PARIS -- France on Friday hosted top diplomats from the West and the Arab world Friday to work on organizing a peace conference by year's end that would launch long-dormant Israeli-Palestinian negotiations -- despite slim chances of success.
France has said it felt compelled to act because the opportunities for setting up a Palestinian state alongside Israel are slipping away, while the situation in the region is deteriorating.
U.S. Secretary of State John Kerry and U.N. Secretary-General Ban Ki-moon attended, along with representatives from the Arab League, the European Union and key Arab states. Israeli and Palestinian representatives were absent.
The participants called on the two sides to genuinely commit to the two-state solution. They "are alarmed that actions on the ground, in particular continued acts of violence and ongoing settlement activity, are dangerously imperiling the prospects for a two-state solution", a joint statement said.
The diplomats also reaffirmed "their support for a just, lasting and enduring peace, with two states, Israel and Palestine, living side by side in peace and security" and welcomed "the prospect of convening before the end of the year an international conference".
French President Francois Hollande acknowledged that "we cannot substitute for the parties." He told the gathering that "our initiative aims at giving them guarantees that the peace will be solid, sustainable and under international supervision.".
Participants decided to set up teams by the end of the month to work on economic and security incentives for the Israelis and Palestinians for reaching a deal, French foreign minister Jean-Marc Ayrault said at a news conference.
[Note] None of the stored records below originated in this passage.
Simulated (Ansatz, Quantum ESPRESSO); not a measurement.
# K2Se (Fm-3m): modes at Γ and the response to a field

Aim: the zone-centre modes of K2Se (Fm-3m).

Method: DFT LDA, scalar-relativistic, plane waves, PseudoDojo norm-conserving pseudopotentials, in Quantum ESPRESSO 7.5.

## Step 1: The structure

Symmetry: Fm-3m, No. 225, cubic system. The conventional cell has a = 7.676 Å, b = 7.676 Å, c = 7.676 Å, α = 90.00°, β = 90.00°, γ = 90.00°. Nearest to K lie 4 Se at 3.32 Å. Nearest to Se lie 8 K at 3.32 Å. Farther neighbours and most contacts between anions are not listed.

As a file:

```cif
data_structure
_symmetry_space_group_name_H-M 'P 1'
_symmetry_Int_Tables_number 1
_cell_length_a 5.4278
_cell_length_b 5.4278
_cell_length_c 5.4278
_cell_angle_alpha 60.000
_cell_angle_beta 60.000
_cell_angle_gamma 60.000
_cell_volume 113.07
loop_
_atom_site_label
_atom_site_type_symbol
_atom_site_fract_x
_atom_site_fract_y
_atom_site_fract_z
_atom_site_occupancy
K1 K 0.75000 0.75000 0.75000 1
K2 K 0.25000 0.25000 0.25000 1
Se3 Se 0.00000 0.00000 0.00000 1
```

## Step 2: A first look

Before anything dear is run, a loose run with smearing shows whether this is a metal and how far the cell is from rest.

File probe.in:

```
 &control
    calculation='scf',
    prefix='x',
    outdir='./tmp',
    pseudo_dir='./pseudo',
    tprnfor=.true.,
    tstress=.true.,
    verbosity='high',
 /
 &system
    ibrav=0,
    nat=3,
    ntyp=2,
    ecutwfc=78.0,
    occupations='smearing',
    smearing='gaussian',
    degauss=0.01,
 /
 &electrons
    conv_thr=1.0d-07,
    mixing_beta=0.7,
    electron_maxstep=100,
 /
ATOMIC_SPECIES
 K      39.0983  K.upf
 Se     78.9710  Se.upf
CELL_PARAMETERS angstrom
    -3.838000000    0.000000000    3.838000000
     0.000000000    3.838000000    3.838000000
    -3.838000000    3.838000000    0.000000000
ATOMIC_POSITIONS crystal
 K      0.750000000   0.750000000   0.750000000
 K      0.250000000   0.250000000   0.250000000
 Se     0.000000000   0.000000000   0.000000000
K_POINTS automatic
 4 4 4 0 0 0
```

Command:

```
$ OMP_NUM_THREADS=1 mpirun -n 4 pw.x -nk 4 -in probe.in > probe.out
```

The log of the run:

Asked if he would support an international conference later this year with the Israelis and Palestinians attending, Kerry told reporters: "We're just starting, let's get into the conversations."
Israeli Prime Minister Benjamin Netanyahu has rebuffed the French initiative and said a deal can only be reached in direct negotiations.
Palestinian President Mahmoud Abbas has welcomed France's efforts, in part because it could potentially end a two-decade-old U.S. monopoly on mediation. Palestinians have long complained that the U.S. heavily favours Israel and cannot serve as an honest broker.
The Palestinians seek to establish a state in the West Bank, Gaza Strip and east Jerusalem, lands Israel captured in 1967. In 2012, the U.N. General Assembly overwhelmingly recognized a state of Palestine in these boundaries, though setting up an actual state would requires a deal with Israel.
For now, chances of reviving negotiations appear remote because of lack of common ground.
Unlike his predecessors, Netanyahu refuses to recognize the pre-1967 lines as a starting point for border talks, with agreed upon land swaps -- the internationally backed formula for a peace deal.
Abbas says there's no point going back to talks without ground rules and a timeline for a deal.
Continued Israeli settlement expansion on occupied lands and several months of renewed Israeli-Palestinian violence have also undermined trust.
It's not clear how the French efforts would bridge those gaps.
The last high-level Israeli-Palestinian negotiations were held in 2008 between Abbas and then-Prime Minister Ehud Olmert. Subsequent efforts to restart meaningful talks have failed, most recently in 2014 when Kerry aborted a mediation mission following a year of low-level Israeli-Palestinian meetings.
Abbas aides have said they want other world powers to get involved, like in last year's deal on Iran's nuclear program. The existing model of Israeli-Palestinian talks brokered by the U.S. has failed because of the power gap between an occupying power and those it occupies, they have said.
Israel has rejected the French initiative.
Dore Gold, the director general of Israel's Foreign Ministry, predicted Thursday that the Paris conference will "completely fail" and that the "only way to make peace" is through direct talks.
Israel has indicated an openness recently to some elements of an Arab peace proposal from 2002, which promised peace and recognition of Israel by the Arab and Muslim world in exchange for the creation of a Palestinian state. Gold gave no indication of any movement on that proposal.